Distancing

For the next 3 days, I will explore what the idea of DISTANCING might signify. I suggest that MINDFUL TRAVEL is a type of distancing that enhances our ability to appeciate the diversity of the planet, and to accept our human differences positively.

MINDFUL TRAVEL

Let me begin with an entry from a journal which I kept many years ago, when I was teaching on contract in Transylvania. During that 4 year period, in the context of one of the most beautiful regions of the world, I learned a great deal about isolation and about communication in the absence of a shared language. Most importantly, I learned how to appreciate the space inside my own mind.

I made a decision, right at the start of my expedition to Romania, that I would travel by car, and on my own. I wanted to experience all the changes that are evident on a route that went from Edinburgh, through England, France, Germany, Austria, Hungary and beyond. Air travel and airports collapse the very differences that are the best reasons for travelling. Speed blurs our vision, and certain hotel chains suck the colour out of cultural diversity.

Over the period of 4 years, as I made that journey back and forwards many times, I had less and less desire to listen to music or voices on the car radio. I came to relish the silence, and the constantly changing landscape. I offer you these travel meditations because it strikes me that the lessons I learned then have a new significance now.

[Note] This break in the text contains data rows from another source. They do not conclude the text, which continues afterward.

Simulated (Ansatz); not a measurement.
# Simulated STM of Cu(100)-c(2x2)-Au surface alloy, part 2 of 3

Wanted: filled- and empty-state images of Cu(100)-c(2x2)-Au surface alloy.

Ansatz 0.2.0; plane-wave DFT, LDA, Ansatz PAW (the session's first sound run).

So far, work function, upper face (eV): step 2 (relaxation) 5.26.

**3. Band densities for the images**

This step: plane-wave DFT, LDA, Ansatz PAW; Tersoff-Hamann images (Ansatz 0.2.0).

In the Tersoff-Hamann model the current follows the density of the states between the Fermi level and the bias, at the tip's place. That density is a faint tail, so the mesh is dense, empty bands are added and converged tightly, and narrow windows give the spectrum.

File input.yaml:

There is a road that goes from Budapest to the Transylvanian city of Cluj. Don’t bother trying to find it unless you have the time to desist the lure of the new motorway, the patience to snake along behind a loaded cart-horse, and such blind faith in providence that the absence of sign-posts will appeal to your taste for the rustic unspoiled.

In 1998, this road, the E60, was my Journey to the East. Unlike Hesse’s characters in the novel of that name, I was not searching for ultimate truth; just enough self-knowledge to survive the next stage of my life. It might well have turned out to be a clichéd, even an embarrassing interlude: the female equivalent of some ageing rocker hunched over his Harley bike, not in heroic pose, but because his second hip operation is giving him gyp. What saved me was the sheer reality of the E60. Even now, completely at will, I can transport myself back to the gritty concreteness of its post-communist sparseness, but the memories come like a series of pointillist images. I have to narrow the eyes of my imagination to get the picture.

I recall that, near the end of my first journey there, as the light faded, the sky turned into a huge mackerel, whose shiny belly was behind me and its great, dark tail was ahead of me, heralding night over the Carpathians. I felt suspended between West and East; between my past and my future.

That road is one less travelled now, replaced by a motorway that allows you to move from Budapest airport to Cluj Napoca without seeing the painted cottages, each with its own vine, scores of different types of church roof, women in their wellies, shepherds clad in sheepskin capes, haystacks the way I remember them in Scottish fields, and roadside stalls laden with vegetables.

That was a moving meditation within the silence of my metal box. Not travelling at 550 miles per hour in a jet plane, but stuck for hours behind the driver of a hay cart, often a man who evidently had no fear of being breathalyzed as he sipped his Palinka. I hope there are still travellers like that.